1 July 2014

Cheaper mobile bills for EU travellers.

The cost of using a mobile device to go online abroad in the EU has been halved today, a timely boost for those visiting European destinations this summer.

In changes to regulations that came into effect on 1 July, the maximum price for data roaming, downloading data while in another European Union country, has been slashed by 55 per cent from last year.

Mobile data usage is now capped at 16p per MB, down from 36p.  Holidaymakers and business travellers to the continent will also get cheaper phone calls and text messages as part of the alterations.

Outgoing voice calls have dropped more than 20 per cent to 15p per minute, while sending a text message is just below 5p, down by a quarter from the 2013 price.

Roaming charges, which are a premium that mobile operators impose on customers when they use their smartphone or smart device in other European Union countries, have been one of the biggest consumer complaints against the telecoms industry in recent years.

The European Union first started capping prices in 2008 and the retail costs of SMS and calls are down by more than 80 percent since then.  However, as consumers return home from a trip abroad to a nasty surprise when they receive their phone bill (‘bill shock’), they are still very conscious of how they use their phones abroad.

The changes are part of a drive by the EU, and specifically under telecoms commissioner Neelie Kroes, to eliminate roaming prices.

"This huge drop in data roaming prices will make a big difference to all of us this summer.  But it is not enough.  Why should we have roaming charges at all in a single market?  By the end of this year I hope we see the complete end of roaming charges agreed," Kroes said.

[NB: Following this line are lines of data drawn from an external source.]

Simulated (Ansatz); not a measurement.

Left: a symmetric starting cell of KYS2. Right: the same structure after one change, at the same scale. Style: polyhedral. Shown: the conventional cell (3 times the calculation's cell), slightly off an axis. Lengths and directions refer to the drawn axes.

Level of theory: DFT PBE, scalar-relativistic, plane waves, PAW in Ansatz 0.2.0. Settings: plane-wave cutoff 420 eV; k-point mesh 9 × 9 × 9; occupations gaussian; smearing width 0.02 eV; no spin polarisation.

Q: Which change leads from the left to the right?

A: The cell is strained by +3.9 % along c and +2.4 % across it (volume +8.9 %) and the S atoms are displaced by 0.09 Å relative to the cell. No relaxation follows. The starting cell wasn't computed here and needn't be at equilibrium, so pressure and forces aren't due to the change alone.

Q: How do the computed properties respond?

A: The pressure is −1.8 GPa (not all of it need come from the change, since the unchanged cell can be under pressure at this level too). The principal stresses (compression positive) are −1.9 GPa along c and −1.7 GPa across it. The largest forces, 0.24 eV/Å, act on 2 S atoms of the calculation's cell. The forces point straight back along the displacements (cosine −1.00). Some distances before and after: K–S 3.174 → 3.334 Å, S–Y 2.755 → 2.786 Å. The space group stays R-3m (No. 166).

A survey published in March by the European Commission found that such is the prohibitive cost of using a mobile abroad that more than one in four Europeans admit to switching their phones off for the duration of a trip elsewhere in the EU.

The report suggested that telecoms companies were missing out on a market of around 300m phone users because of their pricing strategies.

The industry has expressed concern at the EU's price capping tactics, saying that unless lower roaming charges are supported by lower wholesale prices operators would be forced to charge consumers more at home to cover the gap.